Friday, April 17, 2009

Jeans conundrum

I bought this pair of jeans a few months ago, as my other pair had some holes and were looking increasingly shabby (yes it's true.  I typically only have 1-2 pairs of jeans at any one time.  Maybe that makes me a freak).  

The store I buy my jeans at recently changed their sizing to what I think is an unreasonably complicated system for picking out pants.  First you pick a color that you fall under (yellow, red or blue depending on shape), then you figure out your number (not a size, but a number from 1-8) and then length (petite, average, tall).  These factors are all supposed to come together to put you in jeans that fit you better than any jeans you've ever bought before.  It's very complex.  In fact, you can't even buy the pants for the first time without help from a sales associate to explain the system and give you an idea of where to start (believe me, I tried.  I stood staring at the wall o' jeans for 20 minutes looking like an idiot before I finally asked for help).  And now they're switching their other pants to this system, but it's still not like you find your combination and that's that.  Different pants will still fit differently so you have to figure it out for every style you want to buy.  PLEASE SOMEONE TELL ME HOW THIS IS A BETTER SYSTEM THAN REGULAR SIZES.  PLEASE.

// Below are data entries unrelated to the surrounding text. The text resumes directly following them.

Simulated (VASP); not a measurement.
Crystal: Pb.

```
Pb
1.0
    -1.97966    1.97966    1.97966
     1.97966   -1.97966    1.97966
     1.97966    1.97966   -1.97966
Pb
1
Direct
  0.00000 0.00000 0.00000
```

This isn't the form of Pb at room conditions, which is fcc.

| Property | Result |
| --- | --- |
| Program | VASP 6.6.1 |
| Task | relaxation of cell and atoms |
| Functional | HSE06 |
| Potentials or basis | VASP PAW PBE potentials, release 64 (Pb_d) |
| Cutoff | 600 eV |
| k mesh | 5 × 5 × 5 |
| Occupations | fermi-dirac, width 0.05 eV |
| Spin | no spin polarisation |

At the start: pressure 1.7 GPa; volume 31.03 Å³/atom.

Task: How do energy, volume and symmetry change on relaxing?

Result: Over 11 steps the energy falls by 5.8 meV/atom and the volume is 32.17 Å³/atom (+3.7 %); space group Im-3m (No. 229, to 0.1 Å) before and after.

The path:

Anyway, I found jeans, they fit the way I wanted them to, and I loved the color.  They were a little long, but it is not my fault that there's apparently 5 inches of difference between "average" and "petite" and if I have to choose between pants dragging on the floor and pants halfway up my ankle, I choose the floor.


The next number down (remember - not size, NUMBER.  I still don't get it) in these pants made me feel like a stuffed sausage, and that's not how you want to feel in jeans (or anything except sausage casing, I imagine).  So I made my purchase and went about my business.

Here's the problem.  Within about 4 hours of wearing these jeans out of the dryer, I look like I'm wearing a potato sack because they have stretched out so much.  It's very annoying.  I've been dealing with it, but it seems unreasonable that my choices were "too tight to wear in public" and "stretched out so far you look like you can't buy pants".


Yesterday I went shopping after work, and purchased another pair of jeans in the lower number.  I still think they're too tight (though Toni claims that isn't the case) and I'm paranoid that they won't stretch like the others.  For the next few days, at any rate, I'm going to be wearing them strictly around my apartment and doing lots of squats and lunges to see how they come along.


Anyway, I'm hoping that the new jeans will end up being perfect, but really I'm still irritated that I have to do crazy mathematical equations to buy freaking pants!  It should not be that hard! 

 

1 comment:

April said...

I AGREE!!! I go the same store and I am seriously considering boycotting because I cannot stand the new system. There is no way it is easier than sizes, and it doesn't make me feel any better about myself either.

Your order is going in the mail tomorrow, I didn't have it and needed to order it. Enjoy!